Monday, December 03, 2007


Conclusion on White Female #1

(Rock and Roll)

Kofi Fosu Forson

How does a young African man cavort with white Americans and is soon to remove his identity from African Americans while maintaining his roots as an African?

The immigrant is first in line to absorb the new language. It is only true in the minds of those who familiarize themselves with the philosophy of language as in art, literature and music. Such was my plight when I reinvented myself in rock and roll.

Rock and roll as language was delivered within the spirit of the black male. It was however marketed to a commercial and white generation. Understanding rock and roll in this format has influenced me as an African living in the United States. Whereby Willie Dixon helped inspire rock and roll, I listened to Bruce Springsteen as a young man.

White female in rock and roll isn’t as visible as it is conscionable. Performers like Joan Jett, Blondie and Pat Benatar were marketed to disillusioned young men and women. I was drawn to their particular brand of sexuality which wasn’t common in the black girls I knew. With the advent of MTV, I was able to see them in performance.

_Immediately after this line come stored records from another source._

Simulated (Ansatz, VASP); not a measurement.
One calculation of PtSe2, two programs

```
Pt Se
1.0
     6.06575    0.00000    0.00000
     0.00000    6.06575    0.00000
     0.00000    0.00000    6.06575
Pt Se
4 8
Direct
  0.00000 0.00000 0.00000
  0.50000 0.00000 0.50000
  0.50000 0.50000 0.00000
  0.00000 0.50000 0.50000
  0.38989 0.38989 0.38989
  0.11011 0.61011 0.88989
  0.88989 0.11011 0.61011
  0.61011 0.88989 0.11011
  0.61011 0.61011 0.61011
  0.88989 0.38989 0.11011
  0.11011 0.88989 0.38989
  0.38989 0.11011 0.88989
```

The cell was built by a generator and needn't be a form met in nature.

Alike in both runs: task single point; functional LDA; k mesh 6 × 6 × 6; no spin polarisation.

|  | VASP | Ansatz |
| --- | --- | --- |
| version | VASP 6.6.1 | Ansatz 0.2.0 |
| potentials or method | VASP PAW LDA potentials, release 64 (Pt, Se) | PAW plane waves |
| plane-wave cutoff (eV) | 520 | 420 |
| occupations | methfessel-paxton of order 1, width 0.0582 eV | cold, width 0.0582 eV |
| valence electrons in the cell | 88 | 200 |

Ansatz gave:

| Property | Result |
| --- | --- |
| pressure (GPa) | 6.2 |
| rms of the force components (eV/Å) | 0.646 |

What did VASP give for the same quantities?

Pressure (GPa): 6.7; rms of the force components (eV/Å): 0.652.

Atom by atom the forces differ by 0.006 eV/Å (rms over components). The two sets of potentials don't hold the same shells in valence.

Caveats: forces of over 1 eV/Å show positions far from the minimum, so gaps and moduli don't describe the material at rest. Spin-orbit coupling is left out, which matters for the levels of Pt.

What white females in rock and roll were to me that black girls I grew up with weren’t was insatiable. As a child living in Ghana, I wasn’t alerted to sexuality. What was childish and prankish took on a whole new meaning as a young man living in New York.

Cable television furthered the cause with its brand of programming after midnight. I was aware of pornography in adult magazines but the subject was handled in a whole other visual context complete with heterosexual and homo-erotic images.

This element of fornicating brought not desire, rather the understanding that the body was disposable and without intellect sex meant nothing.